It’s been some twenty years or more since I went sport fishing. Back then, you could still use barbed hooks. That’s right, when you hooked into a fish with your 15-20 pound test line, you stopped the boat and played the fish, sometimes for up to 45 minutes.
I recently went to Port Alberni (the real fishing capital) to try my hand at getting some sockeye. On the way out at 5 a.m. I watched the “commercial sportfishing fleet” head out. I made the comment to my buddy that he had forgotten his landing net. “We don’t use a net,” he says, “we don’t even take the boat out of gear when we get a fish on the line. We use 40 pound test line, wind like hell till it’s up to the boat, grab the flasher and flip it into the boat.”
“Whoa, wait a minute, am I missing something? Where’s the sport in that?”
“With a barbless hook you can’t give them any slack or they’ll fall off,” he continues. Then he proceeds to tell me he lost 13 the day before – “probably ripped the mouths off them,” he says.
That’s when I realized we weren’t sport fishing – we were meat hunting.
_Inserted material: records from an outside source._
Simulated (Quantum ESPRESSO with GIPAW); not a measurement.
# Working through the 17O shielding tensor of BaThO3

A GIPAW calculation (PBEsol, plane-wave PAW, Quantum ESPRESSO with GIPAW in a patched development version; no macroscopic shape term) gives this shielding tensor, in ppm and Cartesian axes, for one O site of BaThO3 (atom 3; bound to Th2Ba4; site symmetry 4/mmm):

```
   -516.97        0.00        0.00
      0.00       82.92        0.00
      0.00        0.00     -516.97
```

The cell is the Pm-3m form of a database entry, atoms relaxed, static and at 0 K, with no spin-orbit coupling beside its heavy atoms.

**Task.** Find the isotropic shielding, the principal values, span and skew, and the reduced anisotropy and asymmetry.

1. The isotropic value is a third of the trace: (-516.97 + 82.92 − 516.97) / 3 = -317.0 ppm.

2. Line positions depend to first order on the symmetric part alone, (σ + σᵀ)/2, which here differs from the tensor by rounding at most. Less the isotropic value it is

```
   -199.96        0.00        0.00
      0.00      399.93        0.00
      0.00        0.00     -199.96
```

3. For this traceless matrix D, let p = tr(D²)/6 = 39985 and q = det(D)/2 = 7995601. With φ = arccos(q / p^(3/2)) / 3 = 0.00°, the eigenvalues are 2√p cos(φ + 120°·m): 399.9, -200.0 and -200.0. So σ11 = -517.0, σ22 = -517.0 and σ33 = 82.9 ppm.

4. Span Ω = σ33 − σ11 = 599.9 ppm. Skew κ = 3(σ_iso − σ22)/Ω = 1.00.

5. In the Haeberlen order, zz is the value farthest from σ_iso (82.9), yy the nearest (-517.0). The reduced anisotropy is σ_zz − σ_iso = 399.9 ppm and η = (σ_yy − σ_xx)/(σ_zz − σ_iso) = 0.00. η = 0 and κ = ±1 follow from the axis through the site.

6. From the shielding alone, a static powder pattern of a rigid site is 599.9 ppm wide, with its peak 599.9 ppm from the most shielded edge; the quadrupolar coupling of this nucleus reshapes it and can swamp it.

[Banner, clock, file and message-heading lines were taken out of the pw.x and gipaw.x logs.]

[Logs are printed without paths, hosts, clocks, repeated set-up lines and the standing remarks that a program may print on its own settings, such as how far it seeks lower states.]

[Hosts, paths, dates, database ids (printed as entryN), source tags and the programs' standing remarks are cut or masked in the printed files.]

Well, we never caught any fish because the seiners and gillnetters were out the day before I got there. If this is what we call sportfishing you can have it.
Last year, I made a trip to Southern Ontario and had the opportunity to go fishing. We drove to the lake with boat in tow and I could not believe my eyes – a parking lot for your truck and trailer that we can only dream about. A boat launch where you can put in 4-5 boats at once. An L-shaped breakwater with a huge L-shaped dock to pull your boat to after you have launched it. If you happened to be the poor sucker who had to park at the far end of the lot, there is a man with a golf cart to pick you up and give you a ride to your boat. You can catch salmon, lake trout, pickerel and perch. The best part is that you can use a barbed hook! That’s right, when the fish are biting you only use half the fuel so your carbon footprint is cut in half because you can keep the fish on the line.
This little town doesn’t boast to be the fishing capital of anywhere but could show Campbell River a thing or two about fishing facilities.
I know the ramps are free but the parking lots are full of potholes, you need a four-wheel-drive if it’s low tide (including McIvor Lake) and, usually, there’s nowhere to park. I have had better skid roads and log dumps in my day. If you want to be the salmon capital of the world, at the very least supply a decent boat launch and parking area. You would think it would be embarrassing to show this to tourists. You wouldn’t go skiing at Mount Washington if they didn’t have a proper ski lift would you?